| Source: IBM. Cover for the AI ethics in action: An enterprise guide to progressing trustworthy AI report. |
The global study also indicated that despite a strong imperative for advancing trustworthy AI, including better performance compared to peers in sustainability, social responsibility, and diversity and inclusion, there remains a gap between leaders’ intention and meaningful actions. The study found that:
Business executives are now seen as the driving force in AI ethics
CEOs (28%) – but also Board members (10%), general counsels (10%), privacy officers (8%), as well as risk and compliance officers (6%) - are viewed as being most accountable for AI ethics by those surveyed.
While 66% of respondents cite the CEO or other C-level executive as having a strong influence on their organisation’s ethics strategy, more than half cite board directives (58%) and the shareholder community (53%).
Building trustworthy AI is perceived as a strategic differentiator
Organisations are beginning to implement AI ethics mechanisms. More than three-quarters of business leaders surveyed this year agree AI ethics is important to their organisations, up from about 50% in 2018.
At the same time, 75% of respondents believe ethics is a source of competitive differentiation, and more than 67% of respondents that view AI and AI ethics as important indicate their organisations outperform their peers in sustainability, social responsibility, and diversity and inclusion.
Many companies have started making strides. In fact, more than half of respondents say their organisations have taken steps to embed AI ethics into their existing approach to business ethics.
More than 45% of respondents say their organizations have created AI-specific ethics mechanisms, such as an AI project risk assessment framework and auditing/review process.
Ensuring ethical principles are embedded in AI solutions is an urgent need
However, progress is still too slow. More surveyed CEOs (79%) are now prepared to embed AI ethics into their AI practices – up from 20% in 2018 - and more than half of responding organisations have publicly endorsed common principles of AI ethics.
Yet less than a quarter of responding organisations have operationalised AI ethics, and fewer than 20% of respondents strongly agreed that their organisation’s practices and actions match (or exceed) their stated principles and values.
Bias mitigation
Sixty-eight percent of surveyed organisations acknowledge that having a diverse and inclusive workplace is important to mitigating bias in AI, but findings indicate that AI teams are still substantially less diverse than their organisations’ workforces: 5.5 times less inclusive of women, four times less inclusive of LGBT+ individuals and 1.7 times less racially inclusive.
“As many companies today use AI algorithms across their business, they potentially face increasing internal and external demands to design these algorithms to be fair, secured and trustworthy; yet, there has been little progress across the industry in embedding AI ethics into their practices,” said Jesus Mantas, Global Managing Partner, IBM Consulting.

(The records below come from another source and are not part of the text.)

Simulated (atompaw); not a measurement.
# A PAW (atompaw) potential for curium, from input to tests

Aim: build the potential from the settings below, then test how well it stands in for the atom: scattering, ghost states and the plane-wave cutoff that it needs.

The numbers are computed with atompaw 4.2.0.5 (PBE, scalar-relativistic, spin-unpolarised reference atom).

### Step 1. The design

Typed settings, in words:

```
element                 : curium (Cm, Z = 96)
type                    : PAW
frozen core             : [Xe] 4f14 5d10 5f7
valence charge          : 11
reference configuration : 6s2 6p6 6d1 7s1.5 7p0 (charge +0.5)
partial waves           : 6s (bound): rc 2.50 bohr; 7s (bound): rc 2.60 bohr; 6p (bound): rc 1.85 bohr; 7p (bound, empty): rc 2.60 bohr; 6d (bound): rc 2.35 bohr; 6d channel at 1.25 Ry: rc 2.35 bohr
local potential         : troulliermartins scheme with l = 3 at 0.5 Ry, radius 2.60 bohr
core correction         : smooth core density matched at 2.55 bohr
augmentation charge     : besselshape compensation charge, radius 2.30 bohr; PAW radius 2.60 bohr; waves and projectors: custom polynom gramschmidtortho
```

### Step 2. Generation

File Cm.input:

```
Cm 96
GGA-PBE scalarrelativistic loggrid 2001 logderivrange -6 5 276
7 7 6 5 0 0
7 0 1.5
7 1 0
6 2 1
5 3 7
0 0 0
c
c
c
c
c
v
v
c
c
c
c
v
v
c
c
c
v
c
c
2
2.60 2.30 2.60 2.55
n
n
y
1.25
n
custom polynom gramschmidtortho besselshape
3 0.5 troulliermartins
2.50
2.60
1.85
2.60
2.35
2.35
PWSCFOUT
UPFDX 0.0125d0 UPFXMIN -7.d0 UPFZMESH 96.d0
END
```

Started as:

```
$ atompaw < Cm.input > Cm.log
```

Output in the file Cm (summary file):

“Our IBV study findings demonstrate that building trustworthy AI is a business imperative and a societal expectation, not just a compliance issue. As such, companies can implement a governance model and embed ethical principles across the full AI lifecycle.”
According to IBM, the time for companies to act is now. The study data suggests that those organisations that implement a broad AI ethics strategy interwoven throughout business units may have a competitive advantage moving forward, the company said. Recommended actions for business leaders in the study include:
- Taking a cross-functional, collaborative approach to ethical AI
- Establishing both organisational and AI lifecycle governance to operationalise the discipline of AI ethics
- Taking a holistic approach to incentivising, managing and governing AI solutions across the full AI lifecycle
- Creating an ecosystem with third parties to establish “ethical interoperability”
The IBM Institute for Business Value is the thought leadership think tank for IBM, producing research-backed, technology-informed strategic insights that help leaders make smarter business decisions.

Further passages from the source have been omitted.